Whether your goal is related to hitting harder, throwing further, running faster, or just improving your all-round baseball performance — the best thing you can do for training is to be able to do training properly in the first place.
It’s not enough to just exercise towards something, you need to be able to do it in a way that is pain-free, progressive, and specific to functional baseball performance.
In a sport that is as injury prone as baseball, this means you must take the necessary steps in your training to reduce injury risk at all costs.
The truth is that exercise is one of the most low injury-risk activities you could ever do. If you’re following a well-designed program with good technique, the chances of you getting injured are incredibly low.
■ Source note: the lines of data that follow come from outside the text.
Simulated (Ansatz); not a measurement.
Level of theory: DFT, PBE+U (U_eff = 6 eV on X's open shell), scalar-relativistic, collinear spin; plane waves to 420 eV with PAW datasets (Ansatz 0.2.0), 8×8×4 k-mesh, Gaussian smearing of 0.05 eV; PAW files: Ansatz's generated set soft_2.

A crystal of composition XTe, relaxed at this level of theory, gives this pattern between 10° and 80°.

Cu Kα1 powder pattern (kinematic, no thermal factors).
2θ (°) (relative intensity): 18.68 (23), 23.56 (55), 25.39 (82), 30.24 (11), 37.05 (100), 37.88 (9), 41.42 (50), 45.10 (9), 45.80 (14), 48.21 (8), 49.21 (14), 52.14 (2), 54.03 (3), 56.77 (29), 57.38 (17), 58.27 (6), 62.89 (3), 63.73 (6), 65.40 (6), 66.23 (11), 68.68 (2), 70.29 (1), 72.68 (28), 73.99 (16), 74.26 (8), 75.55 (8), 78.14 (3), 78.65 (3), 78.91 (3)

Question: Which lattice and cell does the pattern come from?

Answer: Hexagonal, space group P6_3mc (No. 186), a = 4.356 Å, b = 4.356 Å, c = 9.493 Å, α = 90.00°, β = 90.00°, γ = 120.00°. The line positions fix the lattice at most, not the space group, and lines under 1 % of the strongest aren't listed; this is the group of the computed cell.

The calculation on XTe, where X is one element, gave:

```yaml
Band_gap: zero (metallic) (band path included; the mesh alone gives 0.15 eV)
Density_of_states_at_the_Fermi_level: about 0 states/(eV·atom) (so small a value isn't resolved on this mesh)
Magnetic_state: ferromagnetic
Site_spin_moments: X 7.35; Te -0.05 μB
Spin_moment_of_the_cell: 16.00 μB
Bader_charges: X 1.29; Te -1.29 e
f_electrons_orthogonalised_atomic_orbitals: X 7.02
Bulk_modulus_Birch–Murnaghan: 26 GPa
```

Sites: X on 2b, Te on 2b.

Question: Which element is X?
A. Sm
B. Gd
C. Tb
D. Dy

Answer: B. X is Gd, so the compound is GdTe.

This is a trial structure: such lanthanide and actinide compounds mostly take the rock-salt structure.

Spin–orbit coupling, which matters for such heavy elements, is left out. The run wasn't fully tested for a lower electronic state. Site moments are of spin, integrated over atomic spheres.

In fact, training has been demonstrated on many occasions to reduce injury risk since you can effectively strengthen the tendons, ligaments, muscles, and bones of the body to make it more resilient to the high-impact moments of baseball.
But, inevitably injury (or just getting hurt) creeps up on us all in one way or another. If it does, use these strategies to make sure you both:
- Don’t aggravate it.
- Prevent injury from happening again.
No Pain No Gain Is Not A Real Thing
When you’re hurt or injured, training “through the pain” is one of the dumbest things you could ever do.
Although this should be obvious, many athletes still use exercises that they know cause pain. This is ego training, and not real training.
If you’re in pain, it’s highly likely that you’re delaying the healing process, or worse, damaging the tissue even further. There’s nothing “hardcore” about this, it only hurts your performance and ultimately you are letting your team down.
Don’t exercise in pain, exercise around pain.
If an exercise hurts you for whatever reason, find a modification that doesn’t. There are hundreds of exercise variations for each muscle group out there, you don’t “need” to only do one of them.
Be Careful With Old Injuries
Injury risk is always increased in those who have previously had an injury in the same area.
Most strength and conditioning professionals know this, but many baseball athletes don’t. They will hurt themselves doing a certain movement, and then go back to doing that movement right away afterwards without modifying their warm up or anything at all.
This is a mistake.
Here are some tips I can offer you about working a previously injured area:
- Progress the amount of weight you use and the total amount of sets/reps you do very carefully in previous injury sites.
- Be hyper-careful about performing the same movement again. For example, if you hurt your ankle doing broad jumps before, be very careful when doing broad jumps again in the future.
- Even though you have to be very careful, don’t neglect previous injury sites either. If you just stop training them, they will become weak and much more susceptible to injury in the future due to their relative weakness in comparison to your other body parts.
- Experience tells me to treat an injury like it’s still an injury for one month even after you have “healed”. Many of us have this one day where we wake up and we’re like “wow, this feels great again!” — it’s not, give it a month.
Do More Conditioning Workouts
Fatigue is a very underrated risk factor for injuries in sports.
Put very simply, the lower your conditioning levels are, the faster you fatigue.
And the faster you fatigue, the faster your technique start to go to crap.
And the faster your technique starts to go to crap, the more and more likely your chance of getting injured becomes.
For this reason, improving your conditioning levels can help you resist fatigue and therefore prevent unnecessary injury risk.
This conditioning factor becomes as much of a positive tool for reducing injury risk during a game as it does in the gym.
Get To Bed On Time
There has been an explosion of research on how sleep impacts body composition and athletic performance in the past few years. But, what nobody seems to be talking about is how it is also directly linked to injury risk as well.
Multiple studies now have all demonstrated that adolescents and adults who are not given at least 7 hours of sleep per night are all at a greater increased risk of injury.
Getting 7-9 hours of sleep per night is critical for baseball performance on many levels, injury risk being only one of those levels.
It’s important to note that I am not talking about causation here, I am merely talking about correlation.
Doing the above factors wrong increases your risk (correlation) for injury, but it doesn’t guarantee (causation) you will/will not get injured.
For baseball, it’s smart to always stay on the side of caution and progress forward from there, anything less would be a sub-optimal approach.